Atmospheric Pressure

The atmosphere is the entire mass of air that surrounds the earth. While it extends upward for about 500 miles, the section of primary interest is the portion that rests on the earth’s surface and extends upward for about 7 1/2 miles. This layer is called the troposphere. If a column of air 1-inch square extending all the way to the “top” of the atmosphere could be weighed, this column of air would weigh approximately 14.7 pounds at sea level. Thus, atmospheric pressure at sea level is approximately 14.7 psi.

As one ascends, the atmospheric pressure decreases by approximately 1.0 psi for every 2,343 feet. However, below sea level, in excavations and depressions, atmospheric pressure increases. Pressures under water differ from those under air only because the weight of the water must be added to the pressure of the air.

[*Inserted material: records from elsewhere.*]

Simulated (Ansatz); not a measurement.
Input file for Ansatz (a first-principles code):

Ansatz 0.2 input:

Atmospheric pressure can be measured by any of several methods. The common laboratory method uses the mercury column barometer. The height of the mercury column serves as an indicator of atmospheric pressure. At sea level and at a temperature of 0° Celsius (C), the height of the mercury column is approximately 30 inches or 76 centimetres. This represents a pressure of approximately 14.7 psi. The 30-inch column is used as a reference standard.

Another device used to measure atmospheric pressure is the aneroid barometer. The aneroid barometer uses the change in shape of an evacuated metal cell to measure variations in atmospheric pressure. The thin metal of the aneroid cell moves in or out with the variation of pressure on its external surface. This movement is transmitted through a system of levers to a pointer, which indicates the pressure.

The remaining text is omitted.